The real Little Green Man from Mars is alive and well and living in Appalachia.

The Truth Is a Lone Assassin by Jonco Bugos


Monday, July 14, 2008

Memories of Mars

As a little kid growing up in Appalachia, I was fascinated by dirt, loved playing in dirt, even without the nifty, little, all-metal toy dump trucks I used to have. The dirt alone was enough to engage me in hour after hour of spring, summer and early fall fun. And that was because the Pennsylvania Appalachian Mountains were — and still are — so green and fertile and damp with dew and summer rain that finding dirt anywhere was rare. Wonderful, dry, sandy dirt was a rare commodity, indeed, during my childhood. Usually, it was filled to the brim with something green and growing.

Pennsylvania dirt was black and rich and incredibly fertile. It would grow anything. I swear, if you lost a quarter in that rich loamy soil in the back yard and you found your twenty-five cents later that summer it would be two dimes and a nickel. Of course, I missed the red planet Mars, my real home, and would have gladly settled for finding twenty-five shiny, new, reddish, coppery pennies instead of silver coins.

I realized at an early age that I was stuck here on Earth and in backward Appalachia, for some unknown reason, a prisoner on a greedy world with an arrested culture where up is down and black is white. Where the rich get richer and the poor get poorer, a rule that is carved in stone, not written in the dirt. That’s why so many bad people get rich so easily here on Earth and why so many good people work for them, in turn, for pennies.

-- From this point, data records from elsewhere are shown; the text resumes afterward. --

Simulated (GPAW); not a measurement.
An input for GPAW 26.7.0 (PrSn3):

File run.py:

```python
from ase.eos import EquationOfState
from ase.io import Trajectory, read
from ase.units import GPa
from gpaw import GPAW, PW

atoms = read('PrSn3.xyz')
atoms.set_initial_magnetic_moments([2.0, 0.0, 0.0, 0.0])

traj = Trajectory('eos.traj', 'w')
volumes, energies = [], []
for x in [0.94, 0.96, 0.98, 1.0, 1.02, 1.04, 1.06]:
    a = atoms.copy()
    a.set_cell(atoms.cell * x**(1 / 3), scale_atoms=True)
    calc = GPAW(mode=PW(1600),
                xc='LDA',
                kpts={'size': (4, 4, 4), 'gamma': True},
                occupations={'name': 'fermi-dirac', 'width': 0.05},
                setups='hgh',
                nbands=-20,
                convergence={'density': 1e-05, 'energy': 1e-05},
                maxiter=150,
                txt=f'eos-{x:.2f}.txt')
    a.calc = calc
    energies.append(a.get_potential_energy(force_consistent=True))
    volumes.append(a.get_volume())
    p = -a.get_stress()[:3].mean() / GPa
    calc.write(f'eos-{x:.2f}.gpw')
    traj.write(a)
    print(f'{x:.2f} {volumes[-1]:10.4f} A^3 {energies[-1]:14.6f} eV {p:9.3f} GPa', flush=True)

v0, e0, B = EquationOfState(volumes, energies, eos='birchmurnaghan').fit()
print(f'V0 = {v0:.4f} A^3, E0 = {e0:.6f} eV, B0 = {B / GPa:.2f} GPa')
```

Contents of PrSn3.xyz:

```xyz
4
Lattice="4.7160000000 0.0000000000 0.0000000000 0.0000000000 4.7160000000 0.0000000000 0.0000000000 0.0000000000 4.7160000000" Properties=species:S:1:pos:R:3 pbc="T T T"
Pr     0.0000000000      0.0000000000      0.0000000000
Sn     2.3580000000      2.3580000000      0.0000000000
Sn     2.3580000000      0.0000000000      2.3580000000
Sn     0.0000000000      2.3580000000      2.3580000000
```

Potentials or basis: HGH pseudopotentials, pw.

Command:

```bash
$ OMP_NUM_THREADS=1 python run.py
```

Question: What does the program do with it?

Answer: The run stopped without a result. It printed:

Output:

But even the touch and feel of red metal in your hands, if only for a few minutes, isn’t worth living that kind of preordained life. Still, even to this day, I love sitting right down in the dry dirt on a hot summer day and sifting the dusty earth through my fingers, holding it up to the wind and letting it scatter as it trickles to the ground between them. Pretending it is red Martian soil instead.

I suppose I could have moved to Georgia where the soil is nice and red. But I’m not all that crazy about peaches and pecans. And a person can only drink so much Coca-Cola.

Besides, missing one home is already bad enough.